Can locust swarms destroy concrete jungles? (2025)

is a 14-minute video loop combining digitally generated imagery with real footage shot in Brussels. The video begins with a seemingly simple, almost absurd question: can locusts destroy a concrete jungle? We know that locust swarms can devastate entire ecosystems, but here the “jungle” is not a landscape of vegetation, but one of concrete and infrastructure.

The video unfolds as a conversation between two entities exploring whether locusts could ever threaten an actual “concrete jungle.” Their exchange gradually drifts into the realm of science fiction, touching on the possibility of locusts being repurposed or weaponized. These speculations echo real-world dilemmas and ethical questions surrounding humanity’s attempts to reshape, control, and instrumentalize nature.

As the dialogue continues, the chain of questions and speculative answers spirals into a kind of madness. Ultimately, the video reflects on nature versus the synthetic, creation versus destruction, and the increasingly blurred boundaries between them as humanity continues to evolve.
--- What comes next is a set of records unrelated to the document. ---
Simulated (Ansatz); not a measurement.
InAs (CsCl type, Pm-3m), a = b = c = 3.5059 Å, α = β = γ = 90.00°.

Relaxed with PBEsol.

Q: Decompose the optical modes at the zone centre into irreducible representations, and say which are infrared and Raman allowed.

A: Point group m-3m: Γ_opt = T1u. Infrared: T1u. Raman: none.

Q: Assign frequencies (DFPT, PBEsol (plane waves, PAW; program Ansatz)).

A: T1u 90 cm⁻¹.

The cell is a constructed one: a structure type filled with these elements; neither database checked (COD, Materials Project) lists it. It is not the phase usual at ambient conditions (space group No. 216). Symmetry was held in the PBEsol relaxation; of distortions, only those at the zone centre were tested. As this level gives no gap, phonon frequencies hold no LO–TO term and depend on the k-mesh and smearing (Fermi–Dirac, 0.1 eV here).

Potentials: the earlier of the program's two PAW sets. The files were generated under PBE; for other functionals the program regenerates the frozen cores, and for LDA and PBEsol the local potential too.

I started with recordings of my own voice, creating the text and vocal material, and then processed these recordings through machine-learning-based voice transformations. The resulting variations formed a small cast of voices, whose dynamic conversation became the foundation for the video’s structure.

It was also an exercise in association. In some way, all the words projected on screen stand on their own. I am interested in how viewers might connect them to other words within the video and perhaps to other ideas and associations in their own minds.